2.11 If these basic conditions are not met, an averaging adjustment will not be made until they are met in a later income year.

Table 2.1 : Explanation of the amendments using the 2016-17 income year as an example

2.12 This table shows how the measure works for primary producers who permanently opted out of income averaging in 2006-07 (or any previous income year).

Income year Year Measure
2006-07 1 Primary producer has permanently opted out of income tax averaging for this income year (or any previous income year).
2007-08 2
2008-09 3
2009-10 4
2010-11 5 10 year waiting period
2011-12 6
2012-13 7
2013-14 8
2014-15 9
2015-16 10
2016-17 1 Income tax averaging automatically starts to reapply as if you were a new primary producer.
2017-18 2 Year 2: offset becomes available if the basic conditions met.

2.13 The 10 year waiting period illustrated above applies to primary producers who opted out in any subsequent income years.

Example 2.1: Primary producer who opted out less than 10 years ago

Amy, an orchardist, opted out of the averaging regime in 2009-10. Under the existing law, her choice to opt out was permanent. Under the new law, Amy is eligible to re-access income tax averaging in the 2019-20 income year when 10 income years have passed. If she runs a primary production business for two years in a row (after the 10 year opt-out period) and the second year of which her basic taxable income is more or equal to the first year, she is eligible for a tax offset.
If Amy has no change in her basic taxable income, no tax offset is payable because her average income is the same as her basic taxable income in each year. If she earns more in year 2, a tax offset is payable.
This means the first year Amy is eligible for a possible tax offset under the averaging rules is the 2020-21 income year.

2.14 In applying the basic conditions after the 10 year opt-out period has passed, none of the years in the opt-out period can be counted for the purposes of income tax averaging. [ Schedule 2, item 2, subsection 392-10(3)]
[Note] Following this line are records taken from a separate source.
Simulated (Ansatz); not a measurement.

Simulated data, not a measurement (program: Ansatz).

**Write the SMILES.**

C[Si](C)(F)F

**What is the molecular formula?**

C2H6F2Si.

Example 2.2: Income years in the opt-out period are not averaged once opt-out period has ended

It is now the 2016-17 income year. Christine opted out of averaging in 2006-07 and ceased primary production activities for several years commencing in 2010-11. Christine was carrying on a primary production business in both the 2015-16 and 2016-17 income years. Further, her basic taxable income for 2015-16 was less than her basic taxable income in the current year (2016-17).
Whilst the amendments apply from the 2016-17 income year, Christine is not eligible for a tax offset until the 2017-18 income year. The measure takes past years into account for the purposes of working out the 10 income year exclusion period, but it does not operate retrospectively.
Upon re-accessing income tax averaging, none of the income years which are subject to the 10 year opt-out period can be taken into account when applying section 392-10.
Accordingly, the first year of the two year eligibility period under section 392-10 is the 2016-17 income year, and not the 2015-16 income year (or any prior year) which fall within the 10 year opt-out period.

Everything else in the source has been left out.